It’s been a while since I’ve done any posts about the commercial establishments that I remember from my midcentury Manse childhood as being located in the two nearby towns, Madoc and Tweed. (Technically Madoc and Tweed are both villages, not towns, but I think most of us think of them as “town.”) A while back I did a fond look back at two of those, Ross’s Ladies’ Wear and Stickwood’s dry-goods store, both located in Madoc – just click on their names and you’ll dig up my original posts.
Anyway, this very day a most interesting thing came in thanks to regular reader Sash, who grew up in midcentury Madoc (I believe just a few years ahead of me). Sash posted it as a comment on my Ross’s Ladies Wear entry, but since that was a while back, many of you may not find it there. And since it raises a question about commercial history in Madoc, and since I know the answer to that question must be out there among my knowledgeable readership, I thought I’d give it a post unto itself.
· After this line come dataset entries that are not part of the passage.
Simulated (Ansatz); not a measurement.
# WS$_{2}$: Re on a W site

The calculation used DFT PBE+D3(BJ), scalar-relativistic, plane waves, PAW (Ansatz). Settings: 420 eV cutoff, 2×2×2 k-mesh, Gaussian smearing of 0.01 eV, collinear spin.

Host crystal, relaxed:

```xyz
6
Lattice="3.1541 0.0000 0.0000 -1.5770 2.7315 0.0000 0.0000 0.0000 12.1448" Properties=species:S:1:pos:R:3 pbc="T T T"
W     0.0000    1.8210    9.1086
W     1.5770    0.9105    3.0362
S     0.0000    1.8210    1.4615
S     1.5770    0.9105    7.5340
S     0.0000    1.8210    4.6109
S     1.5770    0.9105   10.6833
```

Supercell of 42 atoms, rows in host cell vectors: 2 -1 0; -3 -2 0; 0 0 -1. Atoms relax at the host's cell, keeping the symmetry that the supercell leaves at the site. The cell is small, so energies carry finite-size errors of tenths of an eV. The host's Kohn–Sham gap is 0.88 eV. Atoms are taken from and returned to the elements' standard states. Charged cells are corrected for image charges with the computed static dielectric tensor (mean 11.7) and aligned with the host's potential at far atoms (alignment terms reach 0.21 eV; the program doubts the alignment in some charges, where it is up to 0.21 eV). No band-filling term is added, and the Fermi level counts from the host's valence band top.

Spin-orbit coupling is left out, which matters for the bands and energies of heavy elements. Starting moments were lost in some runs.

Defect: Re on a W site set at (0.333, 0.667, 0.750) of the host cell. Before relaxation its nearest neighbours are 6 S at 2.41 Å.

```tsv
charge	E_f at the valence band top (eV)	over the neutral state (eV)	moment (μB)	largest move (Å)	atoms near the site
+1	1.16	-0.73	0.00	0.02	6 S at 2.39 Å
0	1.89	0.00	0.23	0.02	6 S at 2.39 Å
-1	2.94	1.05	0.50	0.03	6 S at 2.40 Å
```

In poking around Madoc-related items for sale on eBay, Sash found the vintage matchbook that you can see at the top of this post. Now, I know that many of you of a certain age (like myself) will remember Dack’s shoes; in my youth there was a Dack’s store in every mall and on many urban street corners. The company had rather a sad decline; here is an interesting article about the company’s history and the aforementioned decline – though as you’ll see from the note at the top, not long after it was written there was a relaunch of a refreshed Dack’s brand (more here). The website for what look to be some pretty spiffy 2014 Dack’s shoes is here.
Okay, but as spiffy as those shoes are, it’s not Dack’s per se that I’m interested in. It’s what’s on the back of the matchbook, here:
What, people, is “Thos. A. Ross, Madoc, Ont.”? Is that a connection to Ross’s Ladies’ Wear? But this matchbox is an advert for men’s shoes – and aside from some fluffy slippers (as I recall), Ross’s didn’t sell footwear of any sort, women’s or men’s.
So who can tell me about Thos. A Ross? Was it a shoe store, or a dry-goods store like Stickwood’s that sold shoes and many other things? And where was it located? And when was it in existence? And what was its connection (if any) to Ross’s Ladies’ Wear?
I know you know, people. Please share!